LeBron Decision II: All Mavs Can Do Is Wait

A frenetic dust storm has descended on Vegas in the form of a league-altering meeting between LeBron James and Pat Riley. Rick Carlisle is about to descend on Vegas, too. But there is no frenzy, as the Mavs coach is calmly tutoring the likes of Gal Mekel and Ivan Johnson. 'Nobody can sign anything until the 10th,' Rick says. 'We're working every angle we can.' Working. And watching.

LeBron James is always at the forefront of NBA business, never more than now, as he shops himself on the free-agent market. The Miami Heat and Cleveland Cavaliers have in recent years coattailed their way to the fore thanks to the sport's best player, and are now jousting to do the same today.

Miami has earned the inside track here, as his most recent employer, and at least out of respect, James meets this afternoon with Heat president Pat Riley in Las Vegas. Miami is the "home team'' here and can therefore offer James a five-year max deal starting at $20.7 mil; other bidders can offer just four years.

LeBron, though, is one of a kind. His earning power is such that he could desire a shorter-term deal and a chance to hit the market again in, say, three years.

Or he might wish to leave the "home team'' for his "home town'' (home state, actually, as Akron isn't quite Cleveland). This possibility has created all sorts of educated guessing ... and some uneducated guessing ... about "winds blowing'' and theories about his wife's influence and fluctuating percentages.

What is known: Riley will pitch the Heat's immediate rebuild, not just with the recent addition of minor parts like Josh McRoberts and Danny Granger but also with ideas about how LeBron can remain teamed with Wade and Bosh ... or maybe there's a way to add Carmelo Anthony instead.

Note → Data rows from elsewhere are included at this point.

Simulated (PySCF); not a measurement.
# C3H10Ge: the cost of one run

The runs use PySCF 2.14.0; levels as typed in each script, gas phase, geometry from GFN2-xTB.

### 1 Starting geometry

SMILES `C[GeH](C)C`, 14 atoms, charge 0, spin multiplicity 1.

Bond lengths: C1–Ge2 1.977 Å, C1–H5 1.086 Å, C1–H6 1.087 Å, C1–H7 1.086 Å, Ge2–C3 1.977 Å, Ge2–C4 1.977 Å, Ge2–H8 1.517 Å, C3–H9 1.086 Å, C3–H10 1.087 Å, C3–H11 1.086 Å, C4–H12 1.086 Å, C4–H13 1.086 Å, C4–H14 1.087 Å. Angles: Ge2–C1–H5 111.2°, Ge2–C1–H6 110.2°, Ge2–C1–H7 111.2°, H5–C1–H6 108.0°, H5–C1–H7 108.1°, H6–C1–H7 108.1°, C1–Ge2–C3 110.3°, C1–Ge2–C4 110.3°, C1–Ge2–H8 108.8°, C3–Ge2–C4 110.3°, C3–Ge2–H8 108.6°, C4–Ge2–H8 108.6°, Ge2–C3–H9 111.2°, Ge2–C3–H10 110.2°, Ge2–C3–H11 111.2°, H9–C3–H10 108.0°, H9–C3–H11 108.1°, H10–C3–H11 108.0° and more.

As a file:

The Cavs will pitch a plan that is in motion as we speak. They locked up young stud point guard Kyrie Irving with a five-year, $90 million extension that can be signed, as Carlisle notes, on Friday. On Wednesday, they moved out $9.5 million in salary in a three-team trade with Boston and Brooklyn that now gives them about $21.7 million of room ... a hand-in-glove fit for and James' $20.7-million max.

And Cleveland can do more. They don't require "room'' to make a monster trade for, say, Kevin Love. They don't need room for Merry Minimums like Ray Allen to ring-chase alongside James. Heck, Cleveland's biggest obstacle might be to get owner Dan Gilbert and LeBron to forgive one another for their comic sans breakup in 2010.

And what of the Dallas Mavericks? They must wait.

Impatience from fans is understandable, but no more deserved that the time LeBron and his ilk are talking to make up their minds on decisions of a lifetime. Somebody wrote that the LeBron Logjam is "crippling'' the process. But why should James be hurried into a decision? So benefit the 29 teams he won't be playing for?

Carlisle recognizes this.

"It's early,'' says the Mavs coach, who spent part of Wednesday in the AAC gym overseeing members of the Mavs summer-league squad like journeyman center Ivan Johnson and young guard Gal Mekel. “We’re very optimistic. It’s a very exciting time in our business. There’s an opportunity for a lot of movement and to make your team better.” ''

The Mavs have made their position clear to LeBron as one of five teams given a preliminary meeting with agent Rich Paul. (And, Mavs owner Mark Cuban tells us, that session went "extremely well.'') The current vibe suggests Dallas will be on the outside looking in, with Cleveland and Miami in charge of stirring up all the desert dust.


As of late Tuesday, though, the Mavs had not been informed by the James camp that it was down to a two-team race. So Dallas waits. Waits for word on that second meeting. Waits for the dominoes to fall that would put LeBron in Miami or Cleveland, with the losing bidder grabbing a seat in the Musical Chairs game for other small forwards like Parsons, Deng and Ariza ... and then, aggressive as Dallas might be in those cases, still, ultimately, waits some more. (In other words: If, for instance, Cleveland doesn't get LeBron, the Cavs can use that cap room to chase Parsons - and possibly elbow Dallas out of the way.)

“A lot of this is driven by the activity of the best players and if the best players remain undecided, it’ll hold things up awhile,” Carlisle says. “But that’s their right.''

Indeed. And as big-fish free agents, it's a right they've earned. And nothing -- not our impatience, not the Mavs' hunger, not even the promises being made to LeBron in the desert -- change that. Until LeBron himself decides on a change.